Akai tipped their hand late last year that they were moving more toward live performance. With APC Live hardware leaked and in the wild, maybe it’s time to take another look. MPC software improvements might interest you with or without new hardware.
MPC 2.3 software dropped mid-November. We missed talking about it at the time. But now that we’re (speculating, unofficially) that Akai is releasing new hardware based around the APC at some point in some form, it puts this update in a new light. Background on that:
Whether or not the leaked APC Live hardware appeals to you, Akai are clearly moving their software in some new directions – which is relevant whatever hardware you choose. We don’t yet know if the MPC Live hardware will get access to the APC Live’s Matrix Mode, but it seems a reasonable bet some if not all of the APC Live features are bound for MPC Live, too.
And while we don’t know what the alleged APC Live would look like if it shipped, or even what to make of the FCC documentation exactly, we know for sure what MPC 2.3 looks like – since it’s been shipping for a couple of months.
And MPC 2.3 added major new live performance features, as well as significant internal synths, to that standalone package. Having that built in means you get it even without a computer.
New in 2.3:
- A vintage-style, modeled analog polysynth
- A bass synth
- A tweakable, physically modeled electric piano
As with NI’s Maschine, each of those can be played from chords and scales with the pads mode. But Maschine requires a laptop, of course – MPC Live doesn’t.
A new arpeggiator, with four modes of operation, ranging from traditional vintage-style arp to more modern, advanced pattern playback
And there’s an “auto-sampler.”
That auto-sampler looks even more relevant when you see the APC Live. On MPC Live (and by extension APC Live), you can sample external synths, sample VST plug-ins, and even capture outboard CV patches.
Of course, this is a big deal for live performance. Plug-ins won’t work in standalone mode – and can be CPU hogs, anyway – so you can conveniently capture what you’re doing. Got some big, valuable vintage gear or a modular setup you don’t to take to the gig? Same deal. And then this box gives you the thing modular instruments don’t do terribly well – saving and recalling settings – since you can record and restore those via the control voltage I/O (also found on that new APC Live). The auto-sampler is an all-in-one solution for making your performances more portable.
Full details of the 2.3 update – though I expect we’ve got even more new stuff around the corner:
With or without the APC Live, you get the picture. While Ableton and Native Instruments focus on studio production and leave you dependent on the computer, Akai’s angle is creating an integrated package you can play live with – like, onstage.
Sure enough, Akai have been picking up large acts to their MPC Live solution, too – John Mayer, Metallica, and Chvrches all got named dropped. Of those, let’s check out Chvrches – 18 minutes in, the MPC Live gets showcased nicely:
It makes sense Akai would come to rely on its own software. When Akai and Novation released their first controllers for Ableton Live, Ableton had no hardware of their own, which changed with Push. But of course even the first APC invoked the legendary MPC legacy – and Akai has for years been working on bringing desktop software functionality to the MPC name. So, while some of us (me included) first suspected a standalone APC Live might mean a collaboration with Ableton, it does make more sense that it’s a fully independent Akai-made, MPC-style tool.

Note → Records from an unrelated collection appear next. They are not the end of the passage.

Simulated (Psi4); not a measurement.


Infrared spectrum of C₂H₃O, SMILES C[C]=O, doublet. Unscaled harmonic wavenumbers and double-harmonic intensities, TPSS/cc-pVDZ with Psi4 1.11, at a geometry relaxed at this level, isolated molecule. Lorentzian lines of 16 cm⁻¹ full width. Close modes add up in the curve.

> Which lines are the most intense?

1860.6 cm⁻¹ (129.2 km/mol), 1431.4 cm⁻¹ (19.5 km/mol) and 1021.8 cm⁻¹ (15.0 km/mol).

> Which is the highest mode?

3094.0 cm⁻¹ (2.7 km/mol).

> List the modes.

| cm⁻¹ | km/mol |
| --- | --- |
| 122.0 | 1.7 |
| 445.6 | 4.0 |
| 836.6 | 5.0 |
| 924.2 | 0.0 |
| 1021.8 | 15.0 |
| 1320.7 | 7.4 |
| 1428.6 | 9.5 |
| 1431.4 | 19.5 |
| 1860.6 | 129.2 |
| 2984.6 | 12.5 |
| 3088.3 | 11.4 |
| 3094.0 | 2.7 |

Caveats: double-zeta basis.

It also makes sense that this means, for now, more internal functionality. (The manual reference to “plugins” in the APC Live manual that leaked probably means those internal instruments and effects.) That has more predictability as far as resource consumption, and means avoiding the licensing issues necessary and the like to run plug-ins in embedded Linux. This could change, by the way – Propellerhead’s Rack Extensions format now is easily portable to ARM processors, for example – but that’s another story. As far as VST, AU, and AAX, portability to embedded hardware is still problematic.
The upshot of this, though, is that InMusic at least has a strategy for hardware that functions on its own without a computer. Native Instruments, Ableton, and others might be working on something like that that lets you untether from the computer, but InMusic is shipping now, and they aren’t. And perhaps InMusic will soon be shipping any more.
Now the question is whether InMusic can capitalize on its MPC legacy and the affection for the MPC and APC brands and workflows – and get people to switch from other solutions.